–Agendas of meeting still not agreed more than a week into event (see pdf)
–6.4 draft text
By Mathew Carr
Bonn – 12-13 June, 2023 — An envoy at the intersessional climate talks in this German city said Monday countries should agree to proceed with urgency in supplying carbon finance via UN carbon markets.
People in developing countries are already benefiting tremendously from millions of US dollars of finance being provided by nations including Norway, the person said. He wasn’t authorized to speak to reporters.
Projects are making a meaningful contribution to climate protection, yet the forests being protected were hundreds of thousands of hectares rather than the millions of hectares that need the finance, he said. See this in Ethiopia, as one example:
https://www.reddprojectsdatabase.org/view/project.php?id=396
I spoke with another envoy who said the climate talks were struggling to progress because there was too much focus on carbon markets / mitigation and not enough on adaptation.

A third envoy said a decision to delay access to adaptation money held in a trust fund would hurt developing countries’ ability to deal with climate change. There was not enough information available from the UNFCCC on how much is held, the person said.
As of 30 June 2022, cumulative receipts into the Adaptation Fund Trust Fund comprised $211.80 million from the monetization of Certified Emission Reduction credit, $982.00 million from contributions and $41.26 million from investment income earned on the Trust Fund balance. See this website:
That’s $1.2 billion about a year ago
“The Parties to the Paris Agreement decided earlier that, under the mechanism established by Article 6, paragraph 4, of the Paris Agreement (Article 6.4 mechanism), the share of proceeds that is levied to assist developing country Parties that are particularly vulnerable to the adverse effects of climate change to meet the costs of adaptation shall be delivered to the Adaptation Fund. This will comprise:
- A levy of five per cent of Article 6, paragraph 4, emission reduction (A6.4ERs) at issuance;
- A monetary contribution to be set by the Supervisory Body of the Article 6.4 mechanism related to the scale of the Article 6, paragraph 4 activity or to the number of A6.4ERs issued;
- A periodic monetary contribution from the remaining funds received from administrative expenses after the Article 6.4 mechanism becomes self-financing.
CMA 4 noted that the Supervisory Body agreed to deduct three per cent of the issuance fee paid for each request for issuance of Article 6, paragraph 4, emission reductions and collectively transfer them annually to the Adaptation Fund.

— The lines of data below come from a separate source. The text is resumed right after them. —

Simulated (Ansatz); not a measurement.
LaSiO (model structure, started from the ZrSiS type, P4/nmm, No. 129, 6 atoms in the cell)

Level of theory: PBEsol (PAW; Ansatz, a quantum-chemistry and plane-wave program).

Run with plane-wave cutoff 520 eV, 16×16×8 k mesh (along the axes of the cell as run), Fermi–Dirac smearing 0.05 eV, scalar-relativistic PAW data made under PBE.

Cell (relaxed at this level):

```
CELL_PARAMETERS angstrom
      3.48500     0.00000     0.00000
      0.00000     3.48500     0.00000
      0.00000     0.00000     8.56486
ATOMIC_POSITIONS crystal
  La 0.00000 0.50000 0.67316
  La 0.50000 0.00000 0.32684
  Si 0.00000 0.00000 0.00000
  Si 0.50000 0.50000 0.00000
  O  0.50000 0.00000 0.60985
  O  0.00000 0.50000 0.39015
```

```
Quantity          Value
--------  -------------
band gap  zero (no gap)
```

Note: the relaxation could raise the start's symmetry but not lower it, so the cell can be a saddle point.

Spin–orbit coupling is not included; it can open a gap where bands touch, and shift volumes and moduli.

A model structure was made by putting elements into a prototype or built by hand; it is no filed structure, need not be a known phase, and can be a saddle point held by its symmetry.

With regard to the periodic monetary contribution from the remaining funds, the Supervisory Body shall review annually the state of the remaining funds as a result of the income from fees and the expenditure for operating the Article 6.4 mechanism, and decide on the timing and the amount of funds to be transferred to the Adaptation Fund after setting aside the operational reserve for at least three years.
Furthermore, CMA 4 decided that CDM issuance requests with provision status that transition to the Article 6.4 mechanism shall be subject to the share of proceeds for adaptation applicable under the Article 6.4 mechanism.”
CarrZee: given the pace of climate change, a 10% contribution from carbon market deals for adaptation seems like a good place to start.